To date, Ukraine’s foreign supporters have pledged no fewer than 267 155s—both self-propelled and tracked, half of which are M-777s. A 4.5-ton M-777 can fire an unguided shell out to a distance of up to 19 miles. That’s several miles farther than a 152-millimeter 2S3 can fire.
Those extra miles help Ukrainian gunners to target Russian gunners while staying beyond the range of Russian counterbattery fire. The statistics tell the story. In just over a hundred days of fighting, the Ukrainians have destroyed or captured at least 283 Russian heavy mortars, cannons and rocket-launchers. The Russians meanwhile have knocked out or seized 95 Ukrainian heavy guns and launchers.
But war is dangerous. And Ukraine’s new M-777 batteries have suffered losses. In May, a Russian KUB kamikaze drone targeted and damaged an M-777 battery. Yesterday video circulated online depicting Russian artillery striking another M-777 battery, destroying one of the guns.

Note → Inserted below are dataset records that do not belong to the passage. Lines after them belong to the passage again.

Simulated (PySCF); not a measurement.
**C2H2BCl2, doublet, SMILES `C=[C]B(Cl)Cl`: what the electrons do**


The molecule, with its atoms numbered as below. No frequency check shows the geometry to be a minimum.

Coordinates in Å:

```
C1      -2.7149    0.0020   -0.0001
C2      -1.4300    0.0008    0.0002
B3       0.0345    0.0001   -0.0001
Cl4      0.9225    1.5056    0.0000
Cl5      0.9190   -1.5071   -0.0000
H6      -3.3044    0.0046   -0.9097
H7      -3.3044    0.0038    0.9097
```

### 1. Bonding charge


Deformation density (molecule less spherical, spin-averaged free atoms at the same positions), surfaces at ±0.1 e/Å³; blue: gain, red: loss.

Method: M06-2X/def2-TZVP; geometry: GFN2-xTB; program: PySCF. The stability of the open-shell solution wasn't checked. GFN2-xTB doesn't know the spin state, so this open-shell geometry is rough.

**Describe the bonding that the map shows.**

The United States could make good those losses. The M-777s it’s donated so far mostly are ex-U.S. Marine Corps guns that were rendered redundant by the Corps’ accelerating switchover to rocket launchers. The Marines and the U.S. Army still have a thousand M-777s between them. It’s possible some—or many—of them will be making their way to Ukraine.
“We, in collaboration with allies and partners, are pushing artillery long-range fires to the front as quickly as we can,” an unnamed U.S. defense official told reporters last week.